The euro traded steadily at $1.30 on Monday morning after gaining 1.3 percent against the dollar after a disappointing jobs report from the US last week.
This week US Treasury Secretary Jacob J. Lew will meet with European lawmakers to discuss strategies to promote economic growth and resolve the eurozone's debt crisis.
Lew's first stop will be Brussels where he will spend time with central bankers and European Union officials. He is expected to push for more economic stimulus measures rather than the current, German led, austerity centered approach.
The eurozone was in a precarious position after uncertainty flooded the market after the botched Cypriot bailout in March. After the EU proposed raising funds for the nation's bailout by taxing all Cypriot account holders, Cyprus' parliament rejected the bill and shook investors' confidence in the region.
Bloomberg reported on Monday that Portugal's Constitutional Court has turned down EU mandated budget cuts that would affect payments to both state workers and retirees.

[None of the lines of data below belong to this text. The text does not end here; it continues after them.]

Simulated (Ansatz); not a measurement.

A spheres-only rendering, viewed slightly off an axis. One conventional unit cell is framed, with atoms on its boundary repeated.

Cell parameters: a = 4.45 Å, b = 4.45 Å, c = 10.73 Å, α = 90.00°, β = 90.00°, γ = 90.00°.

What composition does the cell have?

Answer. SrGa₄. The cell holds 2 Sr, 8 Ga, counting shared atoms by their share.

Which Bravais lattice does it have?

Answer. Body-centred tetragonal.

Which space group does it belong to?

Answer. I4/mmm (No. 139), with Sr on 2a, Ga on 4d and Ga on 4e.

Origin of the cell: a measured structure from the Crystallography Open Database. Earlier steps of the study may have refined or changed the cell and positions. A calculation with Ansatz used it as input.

Prime Minister Pedro Passos Coelho promised to slash spending elsewhere to compensate for the rejected cuts. Portugal is already struggling with sky high unemployment and lower demand from its European peers as its government works to meet the conditions of its 78 billion euro aid package.
The Portuguese court's decision to bock the EU mandated cuts has emphasized the growing resistance to austerity measures within the eurozone.
With Italy still unable to form a government after an inconclusive election and Portugal seemingly following in Cyprus' footsteps, many are worried that the eurozone is teetering on the edge of a meltdown.